Some not all of the capability, and after 10 years that is the worst planned replacement ever. The computer system was obsolete, true, that the vehicle was over built for its current responsibility, true, but I would have like to have seen one retained full size shuttle, I'de like to see another Hubble go up. But anyway that's a luxury, manned space-flight capability is not, a 'mobile' working space platform is not.

Under no circumstances could I possibly countenance continuation of the Space Shuttle program. The operating costs were through the roof, and there were multiple glaring flaws with the concept that made it far less safe than any manned space vehicle should be, such as the absence of an effective LAS. The only really unique things that the Space Shuttle brought were a large-volume payload bay and manned capabilities; in terms of payload mass, it's pretty thoroughly matched by the Delta IV Heavy, and will be exceeded by the Falcon Heavy and New Glenn.

I would rather have the US go for another couple decades without indigenous human spaceflight capability than risk astronauts in the disaster (and expensive disaster) that was the Space Shuttle.

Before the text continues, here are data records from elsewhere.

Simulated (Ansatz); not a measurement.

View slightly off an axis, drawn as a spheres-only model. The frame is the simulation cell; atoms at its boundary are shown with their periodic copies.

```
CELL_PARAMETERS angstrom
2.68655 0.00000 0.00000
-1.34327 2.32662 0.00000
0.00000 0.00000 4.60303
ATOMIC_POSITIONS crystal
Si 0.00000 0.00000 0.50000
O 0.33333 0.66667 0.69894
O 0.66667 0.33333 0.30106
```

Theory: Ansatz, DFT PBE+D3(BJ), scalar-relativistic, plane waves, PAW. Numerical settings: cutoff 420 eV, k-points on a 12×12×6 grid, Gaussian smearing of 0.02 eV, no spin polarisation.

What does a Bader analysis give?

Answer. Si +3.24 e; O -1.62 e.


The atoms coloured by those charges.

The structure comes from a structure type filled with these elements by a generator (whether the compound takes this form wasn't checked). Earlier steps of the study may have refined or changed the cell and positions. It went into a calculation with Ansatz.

It was a failure as a cargo delivery vehicle due to poor operational tempo and sky-high operating costs (estimated at something in the realm of $18,000/kg). Maintaining "just one" Space Shuttle would make this even worse, since the vast majority of Space Shuttle operational costs were fixed costs that did not change no matter how many or how few launches they made.

It was a failure as a human spaceflight system due to numerous design flaws making it a dangerous craft to be in; on top of that, it had essentially no capacity to go beyond LEO, whereas even the "low-capability" Crew Dragon can go for a lunar free return.